I guessed who she was before I saw her wearing mimosa tweed. On my way up the stairs I looked and she was there, tall and blond. She smiled a slight, quick smile. Her face was avian. Her nose reminded me of Oriane Guermantes, and France was present in the drooping corners of her lips. It created an ambiguity from her smile not so much alluring as bashful. She wore a gray wool skirt with black leggings disappearing into slim, black leather boots. She wore a tiny belt with a shining buckle. A black satchel sat across her shoulders, over a long-sleeved, black shirt. The Neiman Marcus taxonomy put her clothes into the paradoxical category of designer sportswear. If modeling is a sport, these were her warm up sweats.
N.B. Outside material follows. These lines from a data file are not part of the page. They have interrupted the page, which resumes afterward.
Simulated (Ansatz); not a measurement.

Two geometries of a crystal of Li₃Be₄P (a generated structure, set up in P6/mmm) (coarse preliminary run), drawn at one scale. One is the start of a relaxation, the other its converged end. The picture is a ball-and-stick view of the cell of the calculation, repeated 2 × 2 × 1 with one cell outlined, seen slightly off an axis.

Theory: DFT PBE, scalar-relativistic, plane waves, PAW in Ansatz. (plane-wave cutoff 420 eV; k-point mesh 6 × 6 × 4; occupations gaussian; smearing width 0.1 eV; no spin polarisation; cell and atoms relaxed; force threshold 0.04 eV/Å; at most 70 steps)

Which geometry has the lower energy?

I spent the next hour forgetting our encounter. I boxed up the cosmetics: Bvlgari aftershave, Bobbi Brown lipstick, Dior bronzing spray. I was half asleep when the announcement for the morning meeting summoned me to the Chanel boutique on The Plaza.
The Plaza is Neiman’s bottom floor and devoted to women’s clothes. Its lighting is perfectly artificial and exposes every thread. Small squares emerge from the walls: glass partitions their congregations. The faithful would be mute except for the light that makes their fabric sing. The names are in silver above each boutique, chapels on The Plaza’s nave: Jil Sander, Georgio Armani, Armani Collezioni, Akris, Escada, Etro, Donna Karan, Loro Piana, Brunello Cucinelli, and Chanel. I walked to Chanel alongside sales associates clicking across the marble in heels and wooden soles. It made a sound like the release of a firing pin with no round to fire. Thirty games of Russian Roulette converging.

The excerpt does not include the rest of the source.